Sony Pictures // PG-13 // July 4, 2006
List Price: $26.96 [Buy now and save at Amazon]

Review by Eric D. Snider | posted July 14, 2006 | E-mail the Author
THE MOVIE

Right from the start, "Marilyn Hotchkiss' Ballroom Dancing and Charm School" is long on good intentions but short on believability. It begins with a man witnessing a single-car accident that will surely result in the death of the driver. In shock, the dying man speaks to the bystander, and they carry on a conversation -- beginning while the witness is still some 30 feet away from the car.

I say the man would either hurry to the car so he could talk to the victim, or, if he's horrified and in a state of shock himself, he would stay away and not speak at all. But you don't have a shouted conversation with a dying man from 10 yards away, unless you're in a movie and the director thinks that will make it more dramatic.

The dying man tells the witness why he was in such a hurry: He's supposed to have a long-planned reunion with his childhood sweetheart tonight at Marilyn Hotchkiss' Ballroom Dancing and Charm School. Now unable to make it, what with the imminent death and all, he implores the bystander to go in his place, to find Lisa and tell her what happened. So the man goes, and when he finds a room full of ballroom-dance students, rather than asking someone to please point out Lisa to him, or even standing in the center of the room and shouting, "Lisa!," he instead dances with every woman in the place, asking each one individually, after several moments of awkward waltzing, if she is Lisa. Again, this is not what a person would do unless he were in a movie where the writer thought it would be funnier that way.

The writer and director in this case are the same person, Randall Miller, who is offering this mediocre soft-hearted dramedy as an expansion of his 1990 short film of the same name. It is one of those movies about loss, grieving and letting go, but it is also one of those movies about the transformative power of dance. Yet it is not very good at being either one of those kinds of movies.

The dying man is Steve Mills (John Goodman), and in flashback he tells the bystander, Frank Keane (Robert Carlyle), about the wistful days of 1962, when he was a chubby young kid being forced to take dance lessons with all the other kids at Marilyn Hotchkiss' school. It was there he met Lisa, whom he was hurrying to be reunited with when he lost control of his car. (All the 1962 material is footage from that 1990 short film, by the way.)
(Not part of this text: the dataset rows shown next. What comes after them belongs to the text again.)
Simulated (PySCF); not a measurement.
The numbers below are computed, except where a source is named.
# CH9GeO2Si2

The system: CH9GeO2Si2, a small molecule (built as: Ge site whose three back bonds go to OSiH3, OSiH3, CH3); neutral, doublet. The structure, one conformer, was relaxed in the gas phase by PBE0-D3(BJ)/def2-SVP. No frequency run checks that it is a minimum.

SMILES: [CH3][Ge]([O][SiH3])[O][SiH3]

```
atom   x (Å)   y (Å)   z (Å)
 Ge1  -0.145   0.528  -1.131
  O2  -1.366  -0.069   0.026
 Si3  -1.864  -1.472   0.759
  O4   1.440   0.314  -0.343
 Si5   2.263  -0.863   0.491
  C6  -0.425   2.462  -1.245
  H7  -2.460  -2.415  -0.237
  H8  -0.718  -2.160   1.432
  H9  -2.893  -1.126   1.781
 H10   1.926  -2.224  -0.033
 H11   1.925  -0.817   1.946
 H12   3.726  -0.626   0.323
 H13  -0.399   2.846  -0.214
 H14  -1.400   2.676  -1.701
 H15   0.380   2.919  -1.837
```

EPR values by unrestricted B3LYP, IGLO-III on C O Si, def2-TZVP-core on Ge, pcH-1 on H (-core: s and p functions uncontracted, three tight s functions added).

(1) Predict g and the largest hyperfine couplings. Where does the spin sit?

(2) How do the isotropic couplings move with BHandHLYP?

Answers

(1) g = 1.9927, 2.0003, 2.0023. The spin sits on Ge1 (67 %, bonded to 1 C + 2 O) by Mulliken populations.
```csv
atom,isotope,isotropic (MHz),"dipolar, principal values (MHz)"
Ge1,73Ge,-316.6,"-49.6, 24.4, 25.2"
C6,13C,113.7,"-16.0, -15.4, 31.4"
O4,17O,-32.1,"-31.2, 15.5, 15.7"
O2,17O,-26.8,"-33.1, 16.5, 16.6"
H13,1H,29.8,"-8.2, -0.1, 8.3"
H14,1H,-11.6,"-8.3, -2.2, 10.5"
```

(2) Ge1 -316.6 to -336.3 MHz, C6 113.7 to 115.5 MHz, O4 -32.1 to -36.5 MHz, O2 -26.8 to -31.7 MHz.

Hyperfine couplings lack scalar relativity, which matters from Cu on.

Lisa proves to be elusive for Frank, who finds that no one at the Marilyn Hotchkiss school knows her. But Frank, recently a widower and still grieving, could use a little companionship. So he joins the beginners' class, which of course is composed of a variety of "interesting" characters, the likes of which you typically see in movies. One of them is played by Marisa Tomei, and she and Frank eventually have a lazy, underdeveloped relationship. She has a lunkheaded stepbrother played by Donnie Wahlberg, and that character is wildly inconsistent, punching somebody one minute and nearly crying over being expelled from the class the next.

It is a competent but ungraceful film, the sort of thing that needed more polish and probably more objective opinions during the writing and shooting process. The characters solve their problems so predictably, and the resolutions come so naturally, that it's obvious at every step the characters aren't real people but just actors reading from a script.

(Most of this section is from my review of the film's theatrical release and was published previously.)


THE DVD

There are optional English subtitles. There are no alternate language tracks.

VIDEO: There are two versions on the single-sided disc: the original widescreen (2.40:1) anamorphic format, and a pan-and-scan version (in case you only want to see 2/3 of the frame at any given time). The DVD transfer is surprisingly bad, considering the film is less than two years old. The picture looks vaguely grainy and occasionally scratchy. It's a shame, because the commentary discusses the movie's three distinct cinematographic "looks," and none of them look as good as they ought to.

AUDIO: The Dolby Digital 5.0 mix is very nice. The film uses music a lot, so it's imperative that it blend well with the story, and they've done an excellent job of it.

EXTRAS: The chief extra is a commentary by writer/director Randall Miller, co-writer/producer (and Miller's wife) Jody Savin, and cast member Eldon Henson. (Henson played the young Steve in the original short film and has a small role in the new one.) Since the scenes set in 1962 were filmed in 1990, much of the commentary consists of reminiscing -- "That little girl is now a librarian; that park isn't there anymore; etc." And since Henson wasn't involved much in the new film, a lot of the commentary is him listening to Miller talk about it, with Henson saying "Huh!" and "Really!" a lot. The trio are chatty (there's never a silent moment) and moderately amusing at times, but it's overall not a particularly enlightening commentary.

(The commentary can only be heard over the widescreen version of the movie, by the way. You pan-and-scanners get no commentary.)

The only other extra is the original short film (well, 34 minutes) that was expanded into this one. It's interesting to see it as it originally stood, without the present-day framing story, all "Wonder Years"-y in its charming nostalgia. I do wonder why it's presented fullframe, considering it's widescreen when it's incorporated into the new movie, but whatever. As a stand-alone work, it's a nice little film.


IN SUMMARY

It's a harmless but undistinguished movie, given only a so-so DVD treatment. You can skip it.